3. With the Corsair coolers you're looking at closer to the 4.5 GHz range than 5.5 GHz. You'll need to be well sub-zero with a really good chip (some top out at around 5.2 GHz regardless of cooling) to reach 5.5 GHz, and even then stability might be an issue.

4. i vote vapor phase change.

5. I agree with everyone else, 5ghz+ will require phase change.

As BeepBeep said, with phase you will have to worry about condensation. It can work, but you will need to do a very good insulation job, and also keep the humidity low in the room.

6. A phase change with the ability to handle a large load SB-E over 5GHz does not sip power......

If a phase unit is tuned to X watts, asking it to dissipate more does not result in higher temperatures, the unit will *probably* cut out until the pressures drop. A phase builder can add a lot more info.

7. Stupid question - can I run phase change units 24/7/365 @ 100% load?

How much power do phase change units consume?

8. Originally Posted by alpha754293
Stupid question - can I run phase change units 24/7/365 @ 100% load?

How much power do phase change units consume?
Well they work just like a refrigerator...or window air conditioner... etc.
You can run them 24/7, but I don't think anybody would recommend them for a mission critical setup

IMO you are better off just building a second computer like the one you already built and running two of the simulations at a time(?)

9. for what your wanting to do 5ghz is the only sane option and is doable with a small custom water setup, even the xspc rx360 rasa kit would get you there, and really the extra 500mhz is not going to do a whole lot for you. unless your prepared to spend a lot more on power for the cooling let alone the CPU's usage (it's a hungry beast) replacing hardware when it degrades, i'd bet on 6 months at 5.5ghz, maybe less, and making up lost time when it crashes will hold you up more than anything, i'd say it is pretty hard to get rock solid stability at 5.5ghz 24/7.

i'd say beep has it right, just get a 'farm' going on it or throw a couple of xeons in an SR-X, 2 xeons at whatever your max turbo on xeon's is will destroy most sims. i can't remember if your running multiple sims or just the one though, is it the same one over and over, can you set it up so that you can do one iteration on 1 machine and then make some changes and run it on the other, halves your time in one stroke. your simulation isn't single threaded is it, i remember we were talking about single threaded stuff in another forum thread.

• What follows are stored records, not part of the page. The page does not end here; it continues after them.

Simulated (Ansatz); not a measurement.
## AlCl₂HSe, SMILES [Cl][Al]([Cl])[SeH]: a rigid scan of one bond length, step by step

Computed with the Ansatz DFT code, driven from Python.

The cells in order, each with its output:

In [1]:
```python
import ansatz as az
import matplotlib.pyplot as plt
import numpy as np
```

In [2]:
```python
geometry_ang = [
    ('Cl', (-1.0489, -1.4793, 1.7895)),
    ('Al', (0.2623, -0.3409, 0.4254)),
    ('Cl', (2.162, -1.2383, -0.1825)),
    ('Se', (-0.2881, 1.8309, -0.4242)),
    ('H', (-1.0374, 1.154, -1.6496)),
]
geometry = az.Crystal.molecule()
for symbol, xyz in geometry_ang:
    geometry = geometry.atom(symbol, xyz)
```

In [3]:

whats the likelihood that an i7 3820 will run at 5375mhz on 2 cores at -10*c, not 24/7 but stable for when it's needed in single threaded apps? do most chips scale at -10*c or is that not cold enough yet? do you have to be lucky just to get a chip that will do 5375mhz even with SS or Cascade? that would be 43x100(x1.25 gear ratio) is it possible to get that kind of oc with offset voltage and p-states enabled? this would be with a tec chiller set up that would get me to -10*c with the heat load that an i7 3820 puts out, the tecs would take about 400watts of power though.

is there much difference with max stable oc between 2 and 4 cores enabled? power and heat should be way less with 2 i suppose, that's enough of a benefit. can you select which cores are enabled or is it always core# 0 and 1 when in 2 core mode? do these chips usually have pretty even cores in terms of oc or is there considerable variation between the 4?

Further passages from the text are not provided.